The Expected Utility property is not a property that depends on the functional form of the utility function. Its existence depends on satisfying certain "axioms" (which would be more acurately be described as "conditions"), that have to do with preferences/behavior of human beings. They may be given a strict mathematical expression (which is good), but they have to do with preferences, i.e. before any functional form for the utility function is specified. Let's see what that means.
In a comment the OP wrote
"...if x, y, and z are three fixed elements of A, then the quantity $[u(x) - u(y)]/[u(y) - u(z)]$ varies from person to person (among people
who satisfy the vNM axioms), but it does not vary among different vNM
utility functions for the same person. So this quantity conveys
something specific to a person."
It does.
Quoting from Jehle & Renyi (2011) "Advanced Microeconomic Theory" (3d ed), ch. 2 p. 108
"We conclude that the ratio of utility differences has inherent meaning regarding the individual’s preferences and they must take on
the same value for every VNM utility representation of (the weak
preference relation). Therefore, VNM utility representations provide
distinctly more than ordinal information about the decision maker’s
preferences, for otherwise, through suitable monotone transformations,
such ratios could assume many different values."
In their example just before the quote they show that
$$\frac {[u(x) - u(y)]}{[u(y) - u(z)]} = \frac {1-\alpha}{\alpha}$$
where $\alpha$ is a probability that reflects the preferences that we are modelling. Quote again (p. 107)
"Note well that the probability number $\alpha$ is determined by, and is a reflection of, the decision maker’s preferences. It is a
meaningful number. One cannot double it, add a constant to it, or
transform it in any way without also changing the preferences with
which it is associated."
And $(1-\alpha)/\alpha$ is an odds (not "odds ratio").

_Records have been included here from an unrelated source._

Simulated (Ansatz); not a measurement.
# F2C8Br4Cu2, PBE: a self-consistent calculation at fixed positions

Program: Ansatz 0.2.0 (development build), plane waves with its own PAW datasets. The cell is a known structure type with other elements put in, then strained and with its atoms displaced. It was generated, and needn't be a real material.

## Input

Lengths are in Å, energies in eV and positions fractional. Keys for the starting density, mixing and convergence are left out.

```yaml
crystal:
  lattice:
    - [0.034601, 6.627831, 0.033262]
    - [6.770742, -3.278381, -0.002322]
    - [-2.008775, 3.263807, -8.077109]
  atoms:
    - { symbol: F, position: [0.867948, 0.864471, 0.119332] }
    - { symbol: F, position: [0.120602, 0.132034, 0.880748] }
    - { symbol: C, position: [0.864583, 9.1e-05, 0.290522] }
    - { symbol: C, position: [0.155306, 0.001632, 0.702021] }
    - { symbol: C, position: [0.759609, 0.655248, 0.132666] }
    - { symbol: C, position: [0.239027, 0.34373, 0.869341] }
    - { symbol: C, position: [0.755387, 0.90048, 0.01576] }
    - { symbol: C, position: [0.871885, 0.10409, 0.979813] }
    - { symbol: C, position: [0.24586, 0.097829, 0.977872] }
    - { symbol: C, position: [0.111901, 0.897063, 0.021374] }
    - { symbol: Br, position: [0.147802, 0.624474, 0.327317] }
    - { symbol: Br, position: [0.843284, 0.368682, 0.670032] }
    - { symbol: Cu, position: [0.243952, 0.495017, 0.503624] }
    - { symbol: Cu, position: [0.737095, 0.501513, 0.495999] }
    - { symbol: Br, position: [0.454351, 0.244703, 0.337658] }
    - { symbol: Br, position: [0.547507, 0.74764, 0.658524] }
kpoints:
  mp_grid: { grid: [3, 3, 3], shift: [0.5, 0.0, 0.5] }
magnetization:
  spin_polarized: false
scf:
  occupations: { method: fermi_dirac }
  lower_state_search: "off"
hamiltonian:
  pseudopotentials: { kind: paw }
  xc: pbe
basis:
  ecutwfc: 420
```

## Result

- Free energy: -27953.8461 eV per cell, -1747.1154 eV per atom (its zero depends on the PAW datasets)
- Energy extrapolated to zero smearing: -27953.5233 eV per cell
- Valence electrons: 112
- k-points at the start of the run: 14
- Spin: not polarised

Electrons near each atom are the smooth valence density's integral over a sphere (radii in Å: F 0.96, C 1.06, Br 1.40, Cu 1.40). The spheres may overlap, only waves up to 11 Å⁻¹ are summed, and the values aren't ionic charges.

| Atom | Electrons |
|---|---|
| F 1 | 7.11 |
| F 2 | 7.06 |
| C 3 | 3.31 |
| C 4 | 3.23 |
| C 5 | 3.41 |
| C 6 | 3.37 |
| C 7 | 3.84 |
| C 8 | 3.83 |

So here you are: a vNM utility function is associated with the odds that can characterize a person's preferences.
ADDENDUM
After an interesting but too lengthy exchange of opinions and thoughts in the comments with the OP, I decided to enhance this answer with an example, in order to show that in the context of the specific theory of preferences we are discussing, "preference intensity" (as is informally discussed here) cannot be dissociated from "attitude towards risk" -they are inextricably linked.
Assume that an individual declares (as he has every right to): "My preferences are monotonic and I prefer more to less. Moreover, the next five euros will give me exactly the same utility as the five after them". Note that this is the individual speaking -we cannot question him by whether utility can be cardinal or not etc. Starting from zero for convenience, we symbolize his statement as
$$u(10) - u(5) = u(5) - u(0) \implies u(5) = \frac 12 u(0) + \frac 12 u(10) \tag {1}$$
In the context of the discussion with the OP, this is a statement about "preference intensity".
Next we present to this individual the following choice: he can either get $5$ euros, or he can participate to a gamble $G$ where he will get $0$ euros with probability $1/2$ or $10$ euros with probability $1/2$. The individual then declares that he strictly prefers to get the $5$ euros with certainty.
This is a statement revealing "attitude towards risk".
Question: Can the preferences of this individual, as described by his two statements, be represented by a utility function that possesses the Expected Utility Property?
Answer: No.
Proof: By his second statement, the individual revealed that the Certainty Equivalent of the gamble $CE_G$ is strictly less than $5$ euros:
Therefore we have that
$$E[u(G)] = u(CE_G) < u(5) \tag{2}$$
Now for the Expected Utility property to hold, it must be the case that
$$u[G;p(G)] = E[u(G)] = \frac 12 u(0) + \frac 12 u(10) \tag{3}$$
Due to $(2)$ (which expresses the "attitude towards risk" of the individual) we have that
$$(2), (3) \implies \frac 12 u(0) + \frac 12 u(10) < u(5) \tag {4}$$
But this contradicts $(1)$, which expresses "preference intensity" of the individual.
So we conclude that an individual whose preferences are described by the above statements cannot be represented by a utility function that possesses the Expected Utility Property.
In other words, for the Expected Utility property to hold, "attitude towards risk" cannot be dissociated from "preference intensity". If the individual had declared that he was indifferent between the $5$ certain euros and the gamble $G$, then his preferences could be represented by a utility function that had the EU property. But in order to achieve that, we had to "align" the "attitude towards risk" with "preference intensity".